All of this is within my open-eyed awareness. and I’ve written about these things before. Yet, I never quite added them all up to a sum of perhaps me needing to shift my baseline expectations of what I consider a normal life and normal social functioning.
As Steffen points out, when life is in massive disarray, we tend to want to fall back on things that are comfortable. Using the primary example Steffen uses, when facing climate change, we typically tend to embrace one of two perspectives. We believe we can arrive at collective solutions that return it back to normal or perhaps create a new normal. Or we believe that addressing climate change is a lost cause entirely that will inevitably result in total collapse, an apocalypse of sorts.
Steffen contends that the problem with those two stances is that they avoid acceptance of the situation we’re actually in which Steffen describes as one of “profound discontinuity.”
It's one in which we are going through changes that are not only large, but unprecedented, and not only unprecedented, but which are producing states that we haven't yet experienced in the past. And so, what we're experiencing is this reality of our previous experience, expectations, education, comfort, comfortable understandings of things, breaking down in the face of this situation which is not only not normal or a new normal, but which is hard to even understand, and still changing.
Steffen suggests that the problem with this reality of discontinuity that we now all live in is it sets us up with a mental mindset that can’t adequately fathom what we need to do until we accept that life is indeed discontinuous now.
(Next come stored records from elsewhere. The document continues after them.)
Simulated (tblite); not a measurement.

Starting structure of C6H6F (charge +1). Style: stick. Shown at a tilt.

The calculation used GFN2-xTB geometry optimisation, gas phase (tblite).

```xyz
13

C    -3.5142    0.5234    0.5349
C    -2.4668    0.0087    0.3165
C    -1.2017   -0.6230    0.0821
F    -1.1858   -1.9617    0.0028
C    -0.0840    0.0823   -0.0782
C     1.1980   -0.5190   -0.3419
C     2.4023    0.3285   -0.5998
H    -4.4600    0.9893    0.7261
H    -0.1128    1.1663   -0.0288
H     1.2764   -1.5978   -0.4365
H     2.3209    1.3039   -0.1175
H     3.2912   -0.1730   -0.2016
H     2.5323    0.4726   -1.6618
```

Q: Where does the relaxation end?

We’re all acculturated to look at the world in certain ways and perhaps those ways no longer serve us well today. The first step in arriving at what we individually and collectively need to do to improve our lives and the world situation is embrace discontinuity.
However, embracing the reality of climate, political, and societal disarray means the bedrocks of our personal perspectives are shaken. Despite the comfort our former ways of thinking and being in the world bring us, we must let go of that comfort. We must accept that much of the world is changing and may never return to the baselines we experienced in the past.
The world in which we live is shifting quickly and that pace is increasing daily. Apart from the aforementioned challenges, added on top of them are the rapid technological changes we’re experiencing and only beginning to wrestle with when it comes to disruptions resulting from artificial intelligence, automation, and robotics.
For me, the most important part of Steffen’s podcast was the stance that we must still work hard to address the social and world ills facing us today.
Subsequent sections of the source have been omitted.